Whenever the game-bag became full, or the sun too high to be pleasant, we returned to our floating home, probably with some fish purchased from a solitary dip-net fisherman, working at a little clear spot among the tall bulrushes overhanging some tideless deep pool, the favourite resort of his legitimate prey.
About 11 a.m. our breakfast was served, that breakfast a feast for an epicure: choice and fragrantly-scented tea the principal beverage, and fish, newly plundered from the rich stores of the river, the standing dish. How shall I sing your praises, ye finny tribes of the Yang-tze? Large and small, long and short, thick and thin, flat and deep, every conceivable shape and colour, with every possible flavour appertaining to fishes of any part of the world, or the most approved delicacy, I safely pronounce ye unequalled by your brethren of foreign seas, lakes, or running streams. Above all ranks the delicious Ke-yu (chicken-fish), combining the qualities of British salmon, turbot, and whiting, equally the favourite of natives and Europeans, and in some of the distant cities eagerly purchased at fabulous prices by the wealthy gourmands.
The remnants of fish being carried away, the hot and greasy face of As-sam would be thrust into our cabin, followed by that individual's other parts, carefully bearing to his yet strong-appetited masters a brown and juicy pheasant or wild duck, done as he knew how to do them, with Chinese ingenuity and cunning spices. A plentiful supply of fruit—oranges, pears, pumelos, peaches, li-chees, and Chinese preserves—finished a cheap, though almost Sybarite repast; and last, but not least in a hot climate, one glass of ice-cold water was forthcoming.
If the day was not oppressively hot, we would while away the time with books, or my friend would bring out his soft-toned flute, and join in melody with the birds, huge dragon-flies, and other flying, creeping, and crawling things, which had all woke up to be happy in the bright sunshine.

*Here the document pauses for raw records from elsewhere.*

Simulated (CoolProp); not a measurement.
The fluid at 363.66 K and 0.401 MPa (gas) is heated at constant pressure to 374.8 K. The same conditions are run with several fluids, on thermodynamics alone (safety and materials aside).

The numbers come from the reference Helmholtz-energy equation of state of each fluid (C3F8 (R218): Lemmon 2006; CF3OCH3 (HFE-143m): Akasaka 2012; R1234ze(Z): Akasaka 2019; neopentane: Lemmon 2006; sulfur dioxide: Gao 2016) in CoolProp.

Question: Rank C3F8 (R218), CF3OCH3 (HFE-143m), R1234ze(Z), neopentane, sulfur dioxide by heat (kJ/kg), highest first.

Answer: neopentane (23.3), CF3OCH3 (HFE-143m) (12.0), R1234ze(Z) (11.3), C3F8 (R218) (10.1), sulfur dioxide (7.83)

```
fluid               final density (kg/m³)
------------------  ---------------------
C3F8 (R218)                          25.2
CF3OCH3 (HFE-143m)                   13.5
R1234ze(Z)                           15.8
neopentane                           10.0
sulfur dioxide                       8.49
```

Should we, perchance, fall in with some fellow wanderer, we met as brothers and equals; but this did not often happen. Swiftly roll the yellow waters, yellower still in the fierce sunlight, spreading away over islands, villages, and cultivated fields, far into the interior. Sometimes, when in flood, even 500 miles from its mouth, this mighty river is bounded here and there by the glittering horizon of its own waters. At one spot the roof of a tall house just shows above the stream; at another the tops of some great trees may be noticed bending along with the rushing tide.[41]
Purple, dim, and vast, rise the mountains, lazily flaps the white canvas, while through the tall bulrushes beautiful little summer ducks skim about, great "Bramley" kites wheel high above, uttering their piercing cries, and in and out of the feathery-topped bamboo strange and brilliantly-plumaged birds incessantly play. Still we glide with the flowing waters, which, from unknown mysterious regions flow onward, flow ever, towards the great outside ocean, whither for hundreds of centuries it has flowed, untired and unceasing, and whither it will flow to all eternity.
"Ho-li" is echoed along the decks, and reverentially our long-tailed cook brings burning charcoal between iron pincers. The day is too hot now for work, for talking, almost for thinking, and whilst the tide sweeps along, we slowly puff our cheroots and recline under the grateful shade of the awning in a state of semi-coma.
Lying on the flat of our Saxon backs, and lazily wreathing reflective-producing columns of smoke from our Manilas, we build castles in the air, loftier far and not so grim as those which ever and anon frown back at the mountains on either side. We dream with revolver in belt and gun at hand, ready to knock over stray unwary ducks, or savage, plundering, military Manchoos, should it become necessary. Little kings are we in our own right; obsequiously bends As-sam, pattern of boys and servants, to our lordly nod; meekly answers A-foo, lowder, captain, and pirate that he is; for the white men are strong, the Chinese think, and we must be civil to them while awake, even if we murder them when asleep.
We have no bad smells here, no wear and tear and flurry of cities; our habits are primitive, and for the most part, we own the open heavens only as our roof, and breathe the pure and uncontaminated atmosphere of the temperate zone.